Self-concept includes references of how the persons self-perceive, not only in the physical (Goñi, 2009), academic (Marsh & Martin, 2011), and social areas (Madariaga & Goñi, 2009) but also in a more private or individual sphere, the personal self-concept (Goñi, 2000).
Goñi (2000) and Goñi et al. (2011) consider four dimensions for the personal self-concept: the affective-emotional self-concept (how a person sees him/herself as to emotional adjustment or regulation of emotions); ethical/moral self-concept (how much a person considers him/herself an honest person); the self-concept of autonomy (the perception of to which point the person decides on his/her life according to his/her own criteria); and self-realization self-concept (how a person looks him/herself regarding the achievement of his/her life goals). These dimensions are measured through the Personal Self-concept Questionnaire (APE, from its Spanish initials), consisting of 18 questions used in this study.
Therefore the present instrumental study (Montero & León, 2005) has been conducted to provide empirical support for the factorial division of the APE proposed by Goñi et al. (2011), which is justified by the importance of checking the factorial structure of the instrument and the psychometric equivalence of it in different groups. Since, in the context of intergroup comparison, it is essential to consider the need to conduct the adaptation of an instrument of psychological measurement that meets all criteria of equivalence, but -above all- to consider whether the same factorial structure is applicable to different groups of subjects or, more generically, to different populations (Abalo, Levy, Rial & Varela, 2006).
Methods
Participants
In this study, 1485 subjects participated (800 women and 685 men), they are all university students in Mexico. The subjects’ age ranged between 18 and 26 years, with an average of 20.55 and a standard deviation of 1.86 years.
The sample was randomly divided into two parts using the Statistical Package for Social Sciences (SPSS) version 18.0, in order to perform parallel studies to corroborate and verify the obtained results (cross validation).
The first half (subsample 1) was composed of 769 subjects (421 women and 348 men). The ages range between 18 and 26 years, with an average of 20.50 and a standard deviation of 1.86 years.
The second half (subsample 2) was composed of 716 subjects (379 women and 337 men). The ages range between 18 and 26 years, with an average of 20.61 and a standard deviation of 1.87 years.
Instrument
The APE by Goñi et al. (2011) is a Likert scale with five response options ranging from false to true, consisting of 18 items measuring: personal perceptions of self-realization (6 items), honesty (3 items), autonomy (4 items), and emotional adjustment (5 items).

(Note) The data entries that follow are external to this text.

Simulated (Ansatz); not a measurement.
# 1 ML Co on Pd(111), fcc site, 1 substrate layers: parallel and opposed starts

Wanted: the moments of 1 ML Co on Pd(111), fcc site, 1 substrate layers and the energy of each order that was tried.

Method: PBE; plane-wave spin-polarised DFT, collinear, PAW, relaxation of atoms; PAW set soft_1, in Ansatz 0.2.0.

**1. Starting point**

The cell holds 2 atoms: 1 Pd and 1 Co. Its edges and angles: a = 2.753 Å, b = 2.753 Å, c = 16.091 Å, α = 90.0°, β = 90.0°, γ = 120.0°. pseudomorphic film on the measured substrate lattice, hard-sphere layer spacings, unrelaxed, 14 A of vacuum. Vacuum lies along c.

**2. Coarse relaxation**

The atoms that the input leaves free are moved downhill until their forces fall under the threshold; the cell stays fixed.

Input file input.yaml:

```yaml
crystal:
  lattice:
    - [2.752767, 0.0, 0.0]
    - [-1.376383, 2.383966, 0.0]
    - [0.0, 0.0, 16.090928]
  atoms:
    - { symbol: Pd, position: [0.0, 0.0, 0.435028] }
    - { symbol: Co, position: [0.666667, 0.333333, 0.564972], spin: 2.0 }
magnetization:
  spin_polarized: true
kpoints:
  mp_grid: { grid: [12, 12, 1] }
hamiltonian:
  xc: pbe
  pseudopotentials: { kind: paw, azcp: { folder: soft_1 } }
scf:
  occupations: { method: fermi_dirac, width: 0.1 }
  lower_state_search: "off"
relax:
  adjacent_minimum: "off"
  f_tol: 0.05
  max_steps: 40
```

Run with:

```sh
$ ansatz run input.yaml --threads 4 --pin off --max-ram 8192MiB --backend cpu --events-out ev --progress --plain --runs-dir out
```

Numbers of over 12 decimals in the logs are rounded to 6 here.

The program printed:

For this study, three adaptations to the original version by Goñi et al. (2011) were made. First adaptation, in the original version, five response options are scored: (0) false; (1) almost always false; (2) sometimes true, sometimes false; (3) almost always true; and (4) true. In the version used in this research the subject chooses between 11 possible answers. The original scale was combined with this study’s version to make it as follows: false (0); almost always false (1, 2, and 3); sometimes true, sometimes false (4, 5, and 6); almost always true (7, 8, and 9); and true (10). This first adaptation is justified because the subjects, as students, are used to the scale from 0 to 10, since they have been evaluated by the educational system in Mexico.
The second adaptation was to change some terms used in the items of the original version in order to use a language appropriate to the context of the Mexican culture.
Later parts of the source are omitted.